I am experiencing different inference results across different computing architectures, such as 2080TI and 3060 having computing capabilities of 7.5 and 8.6, accordingly. I am using torch 1.13.1+cu116. The model uses also some external codes, such as in detectron2.
What could be the reason for this? Can the underlying math operations differ somehow w.r.t computing architecture and if so, can I somehow try to minimize the differences? Can docker cause discrepancies and/or non-determinism between different builds? Can the same built docker image, used in different machines, cause non-determinism?
Your 2080 does not support TF32 so you won’t be able to enable/disable it.
However, could you explain what “expected” behavior means in this context?
Do you see the same results on both devices if you disable TF32 on the 3090 and if so, are these results “worse” in your metric?
Thank you for the tips. Through visualizations with a couple of samples, the model on 2080 seemed to produce a lot less predictions, but sometimes many overlapping ones, whereas on 3060 the model was accurate and produced more sensible results. But I’ll do some more quantitative comparisons of prediction results with annotated data to see how much they differ in practice as well as try some remedies accordingly.
Update: I have been experimenting with RTX 3090 and RTX 2080 Ti. The model gives quantitatively consistent predictions GPU-wise, but the predictions differ a lot across these GPUs. RTX 3090 demonstrates expected and desired behaviour but with RTX 2080 Ti, there are usually dozens of more predictions, in some cases even hundreds of more. Will continue to investigate. We are seeing that compute capability of >=8.0 is working well.

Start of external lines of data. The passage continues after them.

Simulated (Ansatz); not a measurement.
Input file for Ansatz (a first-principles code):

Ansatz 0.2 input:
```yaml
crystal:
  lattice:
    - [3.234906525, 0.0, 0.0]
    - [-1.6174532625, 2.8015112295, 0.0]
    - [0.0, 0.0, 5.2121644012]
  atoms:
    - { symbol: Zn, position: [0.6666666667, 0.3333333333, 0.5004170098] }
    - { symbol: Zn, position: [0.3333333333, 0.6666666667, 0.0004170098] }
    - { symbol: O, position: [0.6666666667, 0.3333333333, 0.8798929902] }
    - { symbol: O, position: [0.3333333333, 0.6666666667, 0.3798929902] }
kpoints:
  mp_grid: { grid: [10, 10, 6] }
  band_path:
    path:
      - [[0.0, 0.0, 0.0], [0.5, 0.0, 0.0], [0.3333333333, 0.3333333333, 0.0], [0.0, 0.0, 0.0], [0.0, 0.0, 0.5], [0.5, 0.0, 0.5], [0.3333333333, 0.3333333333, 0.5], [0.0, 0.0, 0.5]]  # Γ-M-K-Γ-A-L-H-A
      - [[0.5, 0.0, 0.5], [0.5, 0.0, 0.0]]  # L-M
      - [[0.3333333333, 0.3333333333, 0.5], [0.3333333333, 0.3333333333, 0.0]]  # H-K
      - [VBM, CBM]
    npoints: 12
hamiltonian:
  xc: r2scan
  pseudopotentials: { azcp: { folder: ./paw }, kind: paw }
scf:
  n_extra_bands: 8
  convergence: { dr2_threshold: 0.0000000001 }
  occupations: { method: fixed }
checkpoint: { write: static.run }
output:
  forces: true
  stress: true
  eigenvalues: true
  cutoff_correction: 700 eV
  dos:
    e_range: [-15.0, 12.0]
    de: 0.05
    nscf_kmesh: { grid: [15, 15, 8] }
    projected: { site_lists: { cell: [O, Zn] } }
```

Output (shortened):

When the custom CUDA/C++ extension is built, the code is generated targeting the underlying architecture (e.g. -gencode=arch=compute_75,code=compute_75 -gencode=arch=compute_75,code=sm_75). So the build on 3090 did not work as expected on 2080 Ti. After rebuilding on 2080 Ti, everything works.
Oh, that’s interesting as I didn’t realize you are using custom CUDA code.
I would also expect to see kernel launch errors if the binary isn’t compatible, but it seems your 2080Ti was more than happy to just execute the code?